Tuesday, May 22, 2007

Why are we so powerless and helpless with ourselves? It seems sometimes as if we were like dogs chasing its own tail. Wanting constantly to be yet better, to fix some things within us, to deal with issues which we think we are capable of fixing, dealing with, solving. Yet most of the time seems to be passing on identifying them and living the change while after some time, it seems from a perspective that we did not fix the thing we wanted to after all but fixed accidentally completely different one and actually profitted on it much more than we would on the original task. We do get better, we see the change and to the better but the process itself is very hard. Very tiring, exhausting and time consuming.

Why am I so helpless with wanting to change things within me. I am not a deviant, not a criminal, don't want to rape anybody, kill anybody, steal from anybody or anything. I am a physically and mentally healthy person, having a regular relationship, physically active in all aspects, having a job I like, having great friends, knowing interesting people, going to movies, theather, going to vacations like everyone else. It is just this god damn childhood which seems to make the whole problem.

Why the fuck a period of one's life which has ended ages ago has such a power that it sort of even manipulates your everyday life? I wasn't raped, sexually molested, beaten, cursed at. Went to school, had friends and relationships, went out to play, had some nice holidays, had a loving family. There were two, minor one could say factors: my parents were divorced very early and my mother had a depression (bipolar disorder) which ended up with her suicide later.
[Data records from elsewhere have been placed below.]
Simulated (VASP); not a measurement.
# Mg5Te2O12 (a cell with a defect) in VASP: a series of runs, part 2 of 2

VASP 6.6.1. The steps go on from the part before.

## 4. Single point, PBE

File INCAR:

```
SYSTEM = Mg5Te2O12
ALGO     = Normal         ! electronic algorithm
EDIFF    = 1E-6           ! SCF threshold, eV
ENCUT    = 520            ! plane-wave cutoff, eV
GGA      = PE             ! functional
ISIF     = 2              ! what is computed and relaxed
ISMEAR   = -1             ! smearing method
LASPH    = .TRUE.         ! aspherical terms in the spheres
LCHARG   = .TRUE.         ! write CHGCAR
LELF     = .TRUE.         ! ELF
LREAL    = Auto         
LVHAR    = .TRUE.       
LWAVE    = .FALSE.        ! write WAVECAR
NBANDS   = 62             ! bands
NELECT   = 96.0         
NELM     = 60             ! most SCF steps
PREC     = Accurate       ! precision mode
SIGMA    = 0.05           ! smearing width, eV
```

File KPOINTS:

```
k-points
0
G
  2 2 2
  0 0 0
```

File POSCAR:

A disturbed relationship with my mother. OK, but why this has to be so substantial and weighty in tis consequences. It feels unfair.

Saturday, May 19, 2007

The Dark.

I feel the dark part of me is beginning to take over. The feeling of not being loved, cared about wants to dominate again despite clear facts to the contrary. The power of a learned scheme or behavior is enormous. . . All you can do about it is try to weaken the god damn phenomenon each time it happens. Why does it have to repeat itself? Why by sheer understanding of our own history and by discovery of meaning of various events in our lives we can't get rid of these awful "reaction schemes" that we learned during our lives to defend our psychological systems from what the life used to bring us? Why isn't the knowledge of these mechanics enough to say goodbye to these phenomena? Why simple things just by means of repetition get embedded so deeply in our heads that it is so difficult to un-learn them? You know what it is. It is how the nature made us. It is intended to have positive effect of survival actually. If you observe/come up with a resolutive behavior to a stressful situation you want to repeat it as you see it was helpful with the stresses you've sustained in the past. Then you just repeat it and it becomes a habit to react to the same or (worse) similar situation in a certain way. The way which helped you once.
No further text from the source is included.